Could not unlink the shared memory file, potential race with systemd

I want to be able to add some additional flag in the filenames dumped to /dev/shm to ensure no clashes between workers.

When using a DataLoader with multiple workers it dumps a load of files to /dev/shm, as explained in this link

Now suppose I have a 4GPU box and run a process on each, each spinning up a multiprocessing dataloader. Each dumps information independently to /dev/shm, I’ve found that training can be fine for a few epochs, then crash due to the following error

could not unlink the shared memory file /torch_2999188_550744154

Current hypothesis is that two workers have somehow ended up using the same filename, and one has unlinked it meaning another breaks. Not sure if this is true, but is there a way to modify the file location to torch_{rank}_2999188_550744154 where rank is the rank number of the process?

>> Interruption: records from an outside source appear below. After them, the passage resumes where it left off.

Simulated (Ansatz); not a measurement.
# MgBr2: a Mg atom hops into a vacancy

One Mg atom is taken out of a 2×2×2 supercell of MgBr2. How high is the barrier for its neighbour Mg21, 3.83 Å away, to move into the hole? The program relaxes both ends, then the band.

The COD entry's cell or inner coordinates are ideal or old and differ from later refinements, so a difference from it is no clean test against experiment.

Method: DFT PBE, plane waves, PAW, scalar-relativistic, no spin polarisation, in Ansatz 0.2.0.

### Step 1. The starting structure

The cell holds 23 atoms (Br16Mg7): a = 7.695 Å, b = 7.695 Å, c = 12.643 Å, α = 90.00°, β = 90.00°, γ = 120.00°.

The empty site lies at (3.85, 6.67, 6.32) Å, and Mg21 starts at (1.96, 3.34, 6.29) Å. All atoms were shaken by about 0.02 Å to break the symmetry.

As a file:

That’s an interesting thought, but note that the file name is created via the pid and a random number as seen here:

TORCH_API std::string NewProcessWideShmHandle()
{
  static std::atomic<uint64_t> counter{0};
  static std::random_device rd;
  std::string handle = "/torch_";
#ifdef _MSC_VER
  handle += c10::guts::to_string(GetCurrentProcessId());
#else
  handle += c10::guts::to_string(getpid());
#endif
  handle += "_";
  handle += c10::guts::to_string(rd());
  handle += "_";
  handle += c10::guts::to_string(counter.fetch_add(1, std::memory_order_relaxed));
  return handle;
}

Based on this the difference processes should not be able to create the same file as their pid would be different (and additionally they would need to resample the same random number).

In any case, it seems you have a code snippet which can reproduce the error (after a few epochs), so you could add the rank to the file name, rebuild PyTorch, and see if this would help.

Thanks for the link.

I see, so unlikely this is true.

Can you explain why the above code looks like it should produce three underscores, but the files are always labelled as ‘torch_2999188_550744154’ with two numbers. Is pid definitely being added?

Maybe your PyTorch version is too old and doesn’t use the latest changes?
You can git blame the file and would see when these PRs were merged (e.g. this one and this one).

Ah yes, perfect! I should have thought to check that, thanks very much.

Hi @ptrblck, I’ve upgraded to torch1.13 and it definitely works better, however I’m still getting errors
(albeit less frequently)

RuntimeError: could not unlink the shared memory file /torch_1333031_3417509106_15235 : No such file or directory (2)

It now has the PID attached, but the issue persists.

Is there any straightforward way to just ignore this and turn it into a warning? Seems super rare so I would be happy to just ignore any instances where this happens, I dont know how one would skip through runtime errors in multiprocessing though.

Posting a solution in case anyone comes across this error down the line

This solution was found by a colleague, not by me:

when data is loaded using a DataLoader with num_workers > 0, temporary files in /dev/shm are created and used as temporary storage. Filename is made of the pid of the calling thread, a random number and an incrementing number: (pytorch/MapAllocator.cpp at v1.13.0 · pytorch/pytorch · GitHub), also as can be seen in pytorch/MapAllocator.cpp at v1.13.0 · pytorch/pytorch · GitHub the file is immediately unlinked, but because the file descriptor is kept open, it can still be used to store and read data. Systemd by default cleans up various shared memory related resources for non-system users and I think because the user is not logged into the system, it sees the file created in /dev/shm and unlinks it before the code in MapAllocator.cpp#L345 gets to it. So it is a race condition that systemd is very unlikely to win, but sometimes it does. This situation is described much better by PostgreSQL: Documentation: 15: 19.4. Managing Kernel Resources

Solution was to rebuild the image with RemoveIPC=no

@ptrblck is there any way to change the title to something more useful

e.g. could not unlink the shared memory file using torch version where name clash bug has been fixed

Thanks for the follow up and description of the issue! Yes, I can change the title for you.